Consider $k$ sets $S_1, S_2, \ldots, S_k$, of the following properties:
- For every $i$, $\left|S_i\right| = p$
- For every pair of $i$ and $j$, $\left|S_i \cap S_j\right| = \frac{p}{2}$
Now I need to find the minimum of $\left|\bigcup S_i\right|$ in terms of $k$ and $p$.
(Assume $p$ is large enough to be divisible by any small enough integers)
Via trial and error I suspect the answer to be $$\frac{\left(2^{m + 1} - 1\right)p}{2^m}$$ where $m = \lfloor\log_2 k\rfloor$, but cannot prove it.

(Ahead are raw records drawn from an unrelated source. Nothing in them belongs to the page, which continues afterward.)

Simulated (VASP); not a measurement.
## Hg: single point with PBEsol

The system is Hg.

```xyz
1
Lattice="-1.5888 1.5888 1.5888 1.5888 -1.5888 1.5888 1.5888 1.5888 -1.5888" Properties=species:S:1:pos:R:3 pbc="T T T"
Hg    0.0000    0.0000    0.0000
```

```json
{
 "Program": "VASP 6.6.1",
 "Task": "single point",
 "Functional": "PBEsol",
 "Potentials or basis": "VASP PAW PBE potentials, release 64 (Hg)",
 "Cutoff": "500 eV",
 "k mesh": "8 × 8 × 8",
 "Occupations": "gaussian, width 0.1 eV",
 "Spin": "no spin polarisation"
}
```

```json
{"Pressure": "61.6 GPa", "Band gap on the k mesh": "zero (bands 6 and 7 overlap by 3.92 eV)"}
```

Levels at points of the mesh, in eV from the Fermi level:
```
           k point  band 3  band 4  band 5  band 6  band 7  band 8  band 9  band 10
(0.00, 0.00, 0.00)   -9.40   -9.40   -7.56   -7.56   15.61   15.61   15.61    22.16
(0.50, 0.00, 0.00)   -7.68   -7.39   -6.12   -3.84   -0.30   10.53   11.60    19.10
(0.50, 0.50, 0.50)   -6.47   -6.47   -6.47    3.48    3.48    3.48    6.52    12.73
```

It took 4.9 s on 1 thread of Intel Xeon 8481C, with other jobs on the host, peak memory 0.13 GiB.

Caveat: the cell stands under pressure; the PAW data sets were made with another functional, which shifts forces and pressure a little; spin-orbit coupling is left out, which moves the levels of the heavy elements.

That's also why I give that assumption about $p$, so that one do not need to worry about the situation where $\frac{p}{2^m}$ is not an integer.
Edition: actually, I verified that my suspected answer is wrong. For example, when $k = 5$, I managed to construct the sets using $\frac{5p}{6}$ elements. Now I am not sure what the actual answer should be. :(
Correction: I think I had mistaken $p$ with another variable I used in a larger problem where this proof is required, when giving the $\frac{5p}{6}$ lower bound in the edition above. It should be $\frac{5p}{3}$.
An example would be when $k = 5$ and $p = 6$ (to be divisible by both $2$ and $3$), then my $5$ sets would be $$\left\{1, 2, 3, 4, 5, 6\right\}, \left\{1, 2, 3, 7, 8, 9\right\}, \left\{1, 4, 6, 7, 9, 10\right\}, \left\{2, 4, 5, 7, 8, 10\right\}, \left\{3, 5, 6, 8, 9, 10\right\}$$ using $10$ elements. They are obtained basically as I try to "average" the occurrences of each number (in this example, specifically, letting each number appear $3$ times). Maybe we can go from here, but how to prove in general that this average is reachable?
Not a full answer (or perhaps: answering a different question)
Discussion: For shorthand, write $U = |\bigcup S_i|$. Let $f(k,p)$ denote the minimum $U$, as a function of both $k$ (integer) and $p$ (even integer). There is no decomposition $f(k,p) = g(k) \cdot p$ that holds exactly for all $k,p$. (E.g. if $p=2, k=5$, the only solution I can think of has $U = 6$ where every set has 1 element unique to itself and 1 element common to every set, so $g(5) = 6/2=3$. Meanwhile the OP showed an example for $p=6, k=5, U=10$ so $g(5) = 10/6 = 5/3$.) For that reason, I also find it strange to say lets "assume" $p$ is large and highly composite... unless what you are actually interested in minimizing the ratio $U/p$, e.g. for large $p$, or for optimal $p$. E.g., were you perhaps interested in $h(k) = \min_p {f(k,p) \over p}$, i.e. the minimum ratio (that holds for some $p$, i.e. minimized over all possible even integers $p$)?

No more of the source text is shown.